BECAUSE IT WAS THERE: Charles Douglas-Hamilton on a Yeti Airlines sight-seeing flight on Wednesday following the track taken by his grandfather 80 years ago.
On the 80th anniversary of the first-ever flight over Mt Everest by four Scottish pilots, the grandson of one of them took a commemorative flight to the world's highest mountain in a Yeti Airlines Jetstream 41 on Wednesday.
Two flimsy Westland-Wallace biplanes with open cockpits took off from Purnea in Bihar and flew a roundtrip of 500km in three hours to get to about 50 metres above the 8848m mountain on 3 April 1933.
One of the planes was piloted by Colonel LVS Blacker and Douglas Douglas-Hamilton, the Marquis of Clydesdale.
The famous picture of the Westland-Wallace with call sign G-ACAZ flying towards Mt Everest from the south-east became an iconic image of the early days of aviation and Himalayan mountaineering. The historic flight took place barely 30 years after the invention of powered flight and nine years after the disappearance of Mallory and Irvine on Mt Everest. In fact, one of the reasons for flying over the world’s highest mountains was to find proof that Mallory had made it to the summit.
On Wednesday, Charles, the grandson of the Scottish nobleman and pioneer aviator, Douglas Douglas-Hamilton, re-enacted the flight on a Yeti Airlines Mountain Flight that took the same route as the one in 1933.
"I got a sense of how difficult it must have been to fly on those planes," Charles said as his plane approached Everest on Wednesday, "here I am looking out of the window in a pressurised, heated cabin with oxygen."

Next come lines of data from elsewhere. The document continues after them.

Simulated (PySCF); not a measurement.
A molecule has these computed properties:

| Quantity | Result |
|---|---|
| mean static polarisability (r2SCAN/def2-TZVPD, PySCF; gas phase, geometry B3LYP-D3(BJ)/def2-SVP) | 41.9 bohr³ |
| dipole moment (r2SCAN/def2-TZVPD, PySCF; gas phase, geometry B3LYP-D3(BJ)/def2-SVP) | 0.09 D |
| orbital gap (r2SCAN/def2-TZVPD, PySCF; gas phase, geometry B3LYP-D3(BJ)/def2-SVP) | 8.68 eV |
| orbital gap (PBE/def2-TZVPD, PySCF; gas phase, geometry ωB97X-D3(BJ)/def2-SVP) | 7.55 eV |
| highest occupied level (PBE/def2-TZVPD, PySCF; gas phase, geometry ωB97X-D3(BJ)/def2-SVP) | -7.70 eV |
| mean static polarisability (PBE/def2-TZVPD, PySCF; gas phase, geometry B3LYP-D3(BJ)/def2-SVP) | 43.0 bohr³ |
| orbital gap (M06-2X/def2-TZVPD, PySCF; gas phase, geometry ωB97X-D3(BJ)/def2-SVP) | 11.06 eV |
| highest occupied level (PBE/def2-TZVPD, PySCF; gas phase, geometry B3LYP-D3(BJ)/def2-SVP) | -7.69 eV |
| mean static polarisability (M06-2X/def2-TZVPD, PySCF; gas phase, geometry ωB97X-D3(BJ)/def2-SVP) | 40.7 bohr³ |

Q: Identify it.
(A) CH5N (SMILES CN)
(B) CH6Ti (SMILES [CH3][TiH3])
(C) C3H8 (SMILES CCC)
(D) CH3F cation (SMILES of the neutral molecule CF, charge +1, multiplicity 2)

That flight led directly to the development of pressurisation, heating, and oxygen in high-altitude flights. The engines were specially designed for high-altitude performance and Shell came up with an anti-freeze formula to prevent aviation fuel from getting frozen. Britain was soon engulfed by war and Hamilton and the other pilots flew in the air defence of Scotland.
The famous picture of the modified Westland PV-3 with call sign G-ACAZ being flown by Douglas Douglas-Hamilton on the morning of 3 April 1933 towards the summit of Mt Everest.
It was important for Britain to set some kind of aviation record since the Americans had just flown over both the South and North Poles in 1926 and 1929. The two Westland-Wallace PV-3s were specially modified for high altitude flight, tested, and put into crates and transported by sea to Karachi where they were reassembled and flown to Purnea near the Nepal-India border in Bihar.
A black-and-white film made of the adventure shows the pilots discussing what they should do if the oxygen supply or the heating failed and whether or not they should take parachutes along (they decided not to, to save weight).
They waited for the weather to clear and then climbed on to their planes and took off, banking to the north. They struggled against 100 knot westerly crosswind and minus 50 Celsius to close in on Mt Everest.
Approaching the mountain from the south-east, flying crabwise into the wind, the pilots used the updrafts on the west side of the mountain to lift them over the summit. They inspected the top of Mt Everest, but saw no signs of Mallory. Despite punctured oxygen tubes and malfunctioning survey cameras, the planes made it back safely.
The pilots then disobeyed orders from London to do the whole flight one more time on 19 April and took the survey pictures of the southern slopes of Mt Everest that made possible the first ascent of the mountain 20 years later by Hillary and Tenzing.
The 80th anniversary event is part of the Prestwick Festival of Flight and supported by BAE Systems, which is a direct descendant of Scottish Aviation formed by Hamilton and McIntyre after their record flight. Yeti Airlines flies a fleet of eight 30-seater BAE Jetstream 41 turboprops, which are built in Prestwick.
"It was a ground-breaking and pioneering flight that led directly to refinements in aviation technology that allowed high altitude flights," explained Derek Barbour of BAE Systems who helped design the Jetstream 41 and was on Wednesday's commemorative flight.
Kunda Dixit
3 anniversaries on Everest
*80th 3 April 1933 First flight
*60th 29 May, 1953 First ascent
*50th 22 May, 1963 First American ascent and traverse
First summit landing
Eight years ago, Didier Delsalle landed a Eurocopter AS350 B3 helicopter on the summit of Mt Everest and stayed on top for four minutes. Delsalle set the world record for the highest ever landing and takeoff, but the Nepal government refused to recognise the feat because Eurocopter didn’t have permission to land on the summit. The landing was confirmed by the Fédération Aéronautique Internationale (FAI).